Founder & Principle, Pelican Investment Management, Inc.

 

As the founder of a pioneering investment firm, Tony Pell ‘56 spent much of his career helping clients look forward, building wealth and planning for their future.

Yet Pell urges us to look backward to discover a different kind of wealth: America’s rich history, a small but significant part of which Pell and his family have burnished for generations.

Nearly 200 years ago, one of Pell’s ancestors purchased the crumbling Fort Ticonderoga, which played a critical role in American history; the fort was the site of the first Colonial victory in the Revolutionary War, won when Ethan Allen and Benedict Arnold led a raid seizing it from the British in 1775. Pell’s grandfather, Stephen Pell, opened the fort’s doors to the public in 1909 after leading an extensive renovation of the landmark. Though it was remote, it was one of a handful of historic sites in the nation to be so preserved at the time, and among the first to become tourist attractions.

Pell, who remains on the board of the non-profit organization that runs the star-shaped fort, retains an ardent family pride in Ticonderoga. “We’re not the Rockefellers, you know,” says Pell. “But we somehow pulled it off that we gave this to the American people as a great historic site that deserved to be honored by the country.”

That family pride gave rise to a lifelong belief that at a time when the future looks especially muddy, the past can be an invaluable guide. In addition to his role with the Fort, Pell serves other preservation-oriented groups, including Historic New England and the U.S. Committee of the International Council on Monuments and Sites. “History and civics is really the critical thing to get across to young people today,” says Pell, who well recalls his own Northwood education in those topics.

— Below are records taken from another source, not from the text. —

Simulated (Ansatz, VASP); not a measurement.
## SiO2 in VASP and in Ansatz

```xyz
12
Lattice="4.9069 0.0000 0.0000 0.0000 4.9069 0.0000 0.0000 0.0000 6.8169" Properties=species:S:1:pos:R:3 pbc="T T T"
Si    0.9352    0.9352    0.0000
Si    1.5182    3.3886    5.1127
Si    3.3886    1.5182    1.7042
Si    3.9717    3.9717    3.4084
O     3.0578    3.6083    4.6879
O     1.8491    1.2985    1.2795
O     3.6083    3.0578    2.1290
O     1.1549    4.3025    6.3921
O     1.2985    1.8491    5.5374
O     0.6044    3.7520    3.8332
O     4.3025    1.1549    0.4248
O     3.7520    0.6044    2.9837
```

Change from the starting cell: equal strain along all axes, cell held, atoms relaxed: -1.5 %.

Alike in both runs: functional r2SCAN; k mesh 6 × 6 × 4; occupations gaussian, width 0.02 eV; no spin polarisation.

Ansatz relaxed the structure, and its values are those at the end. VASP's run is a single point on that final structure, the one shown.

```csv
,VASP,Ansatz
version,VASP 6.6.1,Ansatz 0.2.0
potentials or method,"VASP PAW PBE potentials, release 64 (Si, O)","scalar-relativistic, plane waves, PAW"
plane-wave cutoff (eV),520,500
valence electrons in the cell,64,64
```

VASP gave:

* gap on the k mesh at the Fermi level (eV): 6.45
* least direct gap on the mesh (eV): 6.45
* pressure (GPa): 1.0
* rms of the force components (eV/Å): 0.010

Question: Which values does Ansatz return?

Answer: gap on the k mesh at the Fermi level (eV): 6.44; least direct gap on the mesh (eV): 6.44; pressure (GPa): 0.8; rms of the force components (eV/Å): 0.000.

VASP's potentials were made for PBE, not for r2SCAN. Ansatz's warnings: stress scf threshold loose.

“If you don’t understand what went on in a place like Ticonderoga, you’re missing something very significant,” he continues. He thinks back on young men during the Revolutionary War, the same age as his teenaged grandson, “fighting for a cause they barely understood anything about - how could they? But there was something about freedom, and of having the opportunity to advance yourself. That meant something to them, and they went through incredible privation to achieve that. Those are the lessons, I think.”